AI Infrastructure

Context Engineering

Context engineering is the discipline of deciding what a language model should know at inference time, including the source data, structure, and ordering of its working memory.

Context engineering is the successor to prompt engineering. Prompt engineering asked how to phrase the question. Context engineering asks what should be in the model's working memory when it reads the question. The shift matters because modern language models are less bottlenecked by prompt wording and more bottlenecked by the quality of the data they have access to.

The practice spans several layers. Selecting which documents enter the window. Structuring those documents into retrievable units. Defining relationships between entities (accounts, people, calls, objections). Ordering material so the most relevant content is closest to the question. Pruning redundant or low-signal material so the model is not drowning in noise.

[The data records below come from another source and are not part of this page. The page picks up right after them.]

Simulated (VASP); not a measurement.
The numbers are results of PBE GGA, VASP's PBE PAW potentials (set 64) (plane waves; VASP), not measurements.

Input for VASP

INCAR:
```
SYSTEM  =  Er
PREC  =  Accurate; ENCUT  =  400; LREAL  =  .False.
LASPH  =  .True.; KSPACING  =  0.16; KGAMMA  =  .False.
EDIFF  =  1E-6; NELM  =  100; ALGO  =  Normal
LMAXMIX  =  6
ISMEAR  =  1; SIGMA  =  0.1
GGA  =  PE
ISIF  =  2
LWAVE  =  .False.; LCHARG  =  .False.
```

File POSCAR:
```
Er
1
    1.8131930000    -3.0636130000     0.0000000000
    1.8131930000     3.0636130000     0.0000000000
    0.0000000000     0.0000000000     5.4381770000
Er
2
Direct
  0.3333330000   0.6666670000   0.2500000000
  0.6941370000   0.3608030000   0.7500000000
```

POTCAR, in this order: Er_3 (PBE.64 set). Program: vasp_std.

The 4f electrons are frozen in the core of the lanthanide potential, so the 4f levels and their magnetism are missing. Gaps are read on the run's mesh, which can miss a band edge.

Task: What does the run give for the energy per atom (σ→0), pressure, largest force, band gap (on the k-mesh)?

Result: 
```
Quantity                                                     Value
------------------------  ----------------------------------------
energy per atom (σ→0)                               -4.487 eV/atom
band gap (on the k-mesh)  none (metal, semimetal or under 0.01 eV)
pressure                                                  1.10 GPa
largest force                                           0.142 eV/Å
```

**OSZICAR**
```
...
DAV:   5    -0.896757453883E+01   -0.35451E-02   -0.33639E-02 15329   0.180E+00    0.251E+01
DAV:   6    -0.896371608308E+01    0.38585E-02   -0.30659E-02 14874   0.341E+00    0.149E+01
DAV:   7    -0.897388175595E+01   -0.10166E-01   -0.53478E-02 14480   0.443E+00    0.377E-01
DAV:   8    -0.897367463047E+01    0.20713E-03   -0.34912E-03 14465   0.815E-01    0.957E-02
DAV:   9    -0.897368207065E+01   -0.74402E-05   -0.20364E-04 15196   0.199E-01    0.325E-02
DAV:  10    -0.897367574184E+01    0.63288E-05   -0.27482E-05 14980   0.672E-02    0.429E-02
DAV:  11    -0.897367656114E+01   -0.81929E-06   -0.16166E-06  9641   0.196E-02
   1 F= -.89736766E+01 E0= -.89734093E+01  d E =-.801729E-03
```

Context engineering is now a first-class job function inside AI-native teams. It sits between data engineering and applied ML. The output is not a better prompt. The output is a better context layer that any prompt can draw from.

The Amdahl view

Context engineering is the new SEO. Every B2B company running AI in production will discover that model quality matters less than context quality. The winners invested early in structured context layers. The losers kept shipping prompt tweaks and wondering why their agents stayed mediocre. Amdahl's entire thesis rests on this: the team with the best customer context layer wins the GTM AI race, regardless of which model sits on top.